This change requires rename_index_entry_at() to return the new
position.
As git-mv assumes that it runs in a non-bare repository, and is
marked as such in the cmd_struct in git.c, the changes do not have
to be guarded against running in a bare repository.
To test this properly, you need to run t7001 with the environment
variable TEST_CTIME_WITH_SLEEP set non-empty, since there is no way
to manipulate the ctime directly; we have to sleep.

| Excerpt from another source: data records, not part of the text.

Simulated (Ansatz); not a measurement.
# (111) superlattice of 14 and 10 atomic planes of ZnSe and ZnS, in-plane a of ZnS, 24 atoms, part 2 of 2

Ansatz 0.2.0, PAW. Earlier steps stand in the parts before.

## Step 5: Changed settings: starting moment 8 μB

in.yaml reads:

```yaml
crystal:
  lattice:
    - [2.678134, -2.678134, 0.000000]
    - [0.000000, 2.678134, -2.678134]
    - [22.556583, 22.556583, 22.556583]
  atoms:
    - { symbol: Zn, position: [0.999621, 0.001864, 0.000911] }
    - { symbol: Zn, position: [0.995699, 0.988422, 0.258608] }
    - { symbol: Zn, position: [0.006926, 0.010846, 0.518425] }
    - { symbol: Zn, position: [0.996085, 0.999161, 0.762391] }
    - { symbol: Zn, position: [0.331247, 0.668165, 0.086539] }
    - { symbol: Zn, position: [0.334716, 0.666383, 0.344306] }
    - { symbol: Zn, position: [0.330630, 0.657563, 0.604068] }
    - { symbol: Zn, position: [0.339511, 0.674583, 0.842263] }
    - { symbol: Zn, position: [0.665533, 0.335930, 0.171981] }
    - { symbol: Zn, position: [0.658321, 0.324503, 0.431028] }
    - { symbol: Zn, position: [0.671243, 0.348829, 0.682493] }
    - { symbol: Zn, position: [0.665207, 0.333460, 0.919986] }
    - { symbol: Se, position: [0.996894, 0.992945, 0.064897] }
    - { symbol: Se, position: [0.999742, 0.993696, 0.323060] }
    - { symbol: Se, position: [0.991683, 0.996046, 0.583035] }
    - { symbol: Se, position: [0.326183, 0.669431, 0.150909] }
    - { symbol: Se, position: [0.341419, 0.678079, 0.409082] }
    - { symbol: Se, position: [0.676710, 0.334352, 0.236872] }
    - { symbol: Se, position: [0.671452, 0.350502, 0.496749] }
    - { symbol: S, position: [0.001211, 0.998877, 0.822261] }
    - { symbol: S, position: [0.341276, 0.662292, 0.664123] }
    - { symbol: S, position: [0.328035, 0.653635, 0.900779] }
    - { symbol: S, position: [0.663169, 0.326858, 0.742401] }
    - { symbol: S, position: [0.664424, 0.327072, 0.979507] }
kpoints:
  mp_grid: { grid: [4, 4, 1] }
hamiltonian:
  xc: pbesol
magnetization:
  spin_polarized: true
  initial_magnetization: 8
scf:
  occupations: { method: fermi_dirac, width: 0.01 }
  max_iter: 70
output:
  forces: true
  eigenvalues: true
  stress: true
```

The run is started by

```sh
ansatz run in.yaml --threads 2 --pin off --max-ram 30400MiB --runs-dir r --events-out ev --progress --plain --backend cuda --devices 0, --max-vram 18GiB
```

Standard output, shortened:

Signed-off-by: Johannes Schindelin <johannes.schindelin@gmx.de>
---
builtin-mv.c | 15 +++++++++++++--
cache.h | 2 +-
read-cache.c | 4 ++--
t/t7001-mv.sh | 10 ++++++++--
4 files changed, 24 insertions(+), 7 deletions(-)
diff --git a/builtin-mv.c b/builtin-mv.c
index 4f65b5a..166a019 100644
--- a/builtin-mv.c
+++ b/builtin-mv.c
@@ -214,8 +214,19 @@ int cmd_mv(int argc, const char **argv, const char *prefix)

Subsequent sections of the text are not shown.